Bowers: It would be very hard to find NAIS-member schools that are less diverse now than they were a few decades ago, if we are talking about cultural and racial diversity. But when I talk about diversity, I’m talking about all kinds of diversity — socioeconomic diversity, diversity of class and religion, geographic diversity, diversity of family type. Are our schools more diverse? Yes. Are they looking to be more diverse in all the ways that matter? Some are, and some are not.
Maher: There is more work to do…
Bowers: There will always be work to do. And the more diverse your school becomes, the more work there is to do to become a well-functioning, inclusive community. Beyond the goal of bringing in a diverse array of adults and students is the matter of ensuring that all members of the community feel as if they can fully participate in the school, feel that they have all the rights and privileges and opportunities that any other community member would have.
Maher: The Center for Early Education is undergoing some changes in facilities. Can you tell us a little about these changes and how you decided upon the make-up of the school’s new learning spaces?
Bowers: I’m fond of saying that education has changed more in the last five years than it did in my first 35 years as a school head. The pace, the rapidity, the necessity for change is paramount. We have learned too much about what children need not to embrace change in our program, our pedagogy, and our facilities. We need flexible learning spaces to meet the needs of diverse learning communities. The way we teach demands more space — more flexible space — that enhances collaboration, cooperation, creativity, risk-taking, and the iterative process for developing deeper knowledge. When we started this plan five years ago, we spent a lot of time in a process that involved teachers, parents, members of our local community, representatives from the schools we feed into, city officials, talking about educational change and what we needed to look like. It’s those conversations that elevate you out of the mire of day-to-day operations and really inspire you to dream and be creative. Among other things, you can’t have these conversations without coming around to embrace the need to teach resilience and grit and determination. These are the skills we want children to have a chance to practice. It’s not that we weren’t doing some of this before. The changes we’ve made to our learning spaces are designed to help us more consciously encourage the development of such skills and dispositions.

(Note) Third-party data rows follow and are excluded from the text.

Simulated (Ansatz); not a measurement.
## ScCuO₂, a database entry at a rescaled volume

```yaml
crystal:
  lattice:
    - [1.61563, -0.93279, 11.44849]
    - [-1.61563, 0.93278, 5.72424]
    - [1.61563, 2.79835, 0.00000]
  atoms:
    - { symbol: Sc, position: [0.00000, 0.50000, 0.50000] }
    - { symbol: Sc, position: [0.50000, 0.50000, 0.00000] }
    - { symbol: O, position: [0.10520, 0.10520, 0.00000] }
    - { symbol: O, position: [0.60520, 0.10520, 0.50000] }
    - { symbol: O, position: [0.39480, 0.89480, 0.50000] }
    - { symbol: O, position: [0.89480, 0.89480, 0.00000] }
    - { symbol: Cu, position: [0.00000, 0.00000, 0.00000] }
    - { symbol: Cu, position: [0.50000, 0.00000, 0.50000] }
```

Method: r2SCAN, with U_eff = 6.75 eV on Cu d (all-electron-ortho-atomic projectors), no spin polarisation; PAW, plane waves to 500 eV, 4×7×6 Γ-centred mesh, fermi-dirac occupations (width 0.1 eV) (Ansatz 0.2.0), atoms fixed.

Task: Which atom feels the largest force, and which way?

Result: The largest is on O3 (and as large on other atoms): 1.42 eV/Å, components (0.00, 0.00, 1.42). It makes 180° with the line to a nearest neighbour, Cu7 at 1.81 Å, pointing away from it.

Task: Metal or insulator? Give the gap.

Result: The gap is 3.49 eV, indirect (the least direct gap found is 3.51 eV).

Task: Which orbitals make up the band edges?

Maher: Are there other areas where you see facilities and programs diverging in the coming years to accommodate the new research on learning and to support a more diverse student body?
Bowers: I think we are going to see the front of the classroom disappear. We are going to see classroom environments in which we have parents as teachers sharing their knowledge and experience. We’re going to see more of our own students become sharers and deliverers of content over time. Bringing in experts in the fields, at any time, broadens the students’ experiences as well. Want kids to take math and science seriously? Involve the person who designs rockets or roller coasters — and develop the students’ passions for the material we are asking them to learn. Ours is a more connected society; so we need our students to be more connected learners as well. We need to make the connection between the classroom and real life. If children are going to live meaningful lives, this meaning has to start in their school experiences, even at the youngest ages.
Maher: You once stated that one of the shortcomings in schools is “too much management and not enough leadership.” How do you get new school leaders to recognize the difference?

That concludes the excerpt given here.